It's a very disturbing story. The room full of freaks is described with a great deal of disgust and horror. When the narrator passes them by again at the end, the fear is still there, but it's now accompanied by a great deal of sadness and guilt. It's a weird mix of emotions. It's hard to know what to feel. Sure, the main character was betrayed and lied to, so you can sympathize with him to a certain extent, but it's impossible not to hate his cowardly retreat, desertion, and self-imprisonment at the end of the story. Peake's main characters always seem to react first to a crisis by running away from it. It's an irritating habit. Plus, there's the vague sense that the freaks are being picked on just for being freaks, and that's not cool.
I can't say I enjoyed this story, and not just because it left me unsettled, disturbed, and unsatisfied. The writing is also rather weak. It feels like it's trying to be a gothic horror tale, almost in the style of Lovecraft, but it's failing.
I'm glad I read it, but this collection is really not very good. None of these stories are particularly satisfying; in fact, most are some combination of gimmicky, bland, weird, pointless, and ineffective. Except for a few brief moments in the Lamb's lair in "Boy in Darkness," none of them showcase Peake's facility with language and his amazing descriptive abilities. It's interesting to see Peake experimenting here, dallying with memoir, comedy, the surreal, nonsense, and even gothic horror. But none of it comes close to his work in the Titus novels.
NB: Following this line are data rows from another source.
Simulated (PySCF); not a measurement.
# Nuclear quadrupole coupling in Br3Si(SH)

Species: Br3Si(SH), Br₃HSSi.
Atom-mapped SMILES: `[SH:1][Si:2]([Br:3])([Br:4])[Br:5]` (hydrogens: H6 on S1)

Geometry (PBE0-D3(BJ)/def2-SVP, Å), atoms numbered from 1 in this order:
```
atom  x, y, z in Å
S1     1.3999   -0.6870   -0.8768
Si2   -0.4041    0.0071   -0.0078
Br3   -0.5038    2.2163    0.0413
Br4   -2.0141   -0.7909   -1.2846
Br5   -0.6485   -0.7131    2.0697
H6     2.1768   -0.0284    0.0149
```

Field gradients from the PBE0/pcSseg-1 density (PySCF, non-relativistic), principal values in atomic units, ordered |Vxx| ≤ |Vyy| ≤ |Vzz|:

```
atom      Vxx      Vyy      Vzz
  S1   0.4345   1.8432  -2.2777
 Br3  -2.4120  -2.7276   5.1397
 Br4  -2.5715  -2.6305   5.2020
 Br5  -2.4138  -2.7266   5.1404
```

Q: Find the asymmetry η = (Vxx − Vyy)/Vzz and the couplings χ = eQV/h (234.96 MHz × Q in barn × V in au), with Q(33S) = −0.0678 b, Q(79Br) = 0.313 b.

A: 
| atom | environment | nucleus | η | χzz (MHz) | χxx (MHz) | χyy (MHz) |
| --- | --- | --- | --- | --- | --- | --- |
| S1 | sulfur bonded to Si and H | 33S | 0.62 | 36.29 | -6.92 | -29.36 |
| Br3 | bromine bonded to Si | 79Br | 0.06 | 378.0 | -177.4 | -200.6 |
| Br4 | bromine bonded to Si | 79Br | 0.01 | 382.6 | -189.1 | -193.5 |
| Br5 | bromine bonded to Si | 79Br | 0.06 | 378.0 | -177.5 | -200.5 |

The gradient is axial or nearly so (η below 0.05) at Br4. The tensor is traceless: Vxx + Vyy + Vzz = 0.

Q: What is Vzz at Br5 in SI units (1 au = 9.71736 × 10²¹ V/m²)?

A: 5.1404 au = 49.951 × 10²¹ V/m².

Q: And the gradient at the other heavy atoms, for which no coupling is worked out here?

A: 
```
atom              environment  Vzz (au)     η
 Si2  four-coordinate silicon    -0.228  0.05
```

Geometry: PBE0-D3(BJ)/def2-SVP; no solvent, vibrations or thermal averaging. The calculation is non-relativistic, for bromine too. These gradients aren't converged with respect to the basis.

Mervyn Peake: Writings & Drawings
This is a large coffee table book containing a biography of Peake, along with many examples of his writing and art, including works in progress, and both previously published and previously unpublished pieces. I have to admit that I just scanned the biography and the longer excerpts, and concentrated mostly on the poetry and the illustrations. Peake's poetry ranges from nonsense stuff for children, in the vein of Lewis Carroll, to more serious, unrhymed works. I'm sad to say he's not very good at either, although the nonsense is marginally better. What really stands out in this book are his incredible illustrations. His work is really quite imaginative, unique, and beautiful. There's one section showcasing a short epistolary children's story he wrote, accompanied by illustrations of an adventure in the polar regions, that's particularly wonderful. I would also love to see a full set of his illustrations for Alice's Adventures in Wonderland and The Rime of the Ancient Mariner. This is definitely a fascinating book that gave me another, even more detailed look at Mervyn Peake as a man and as an artist.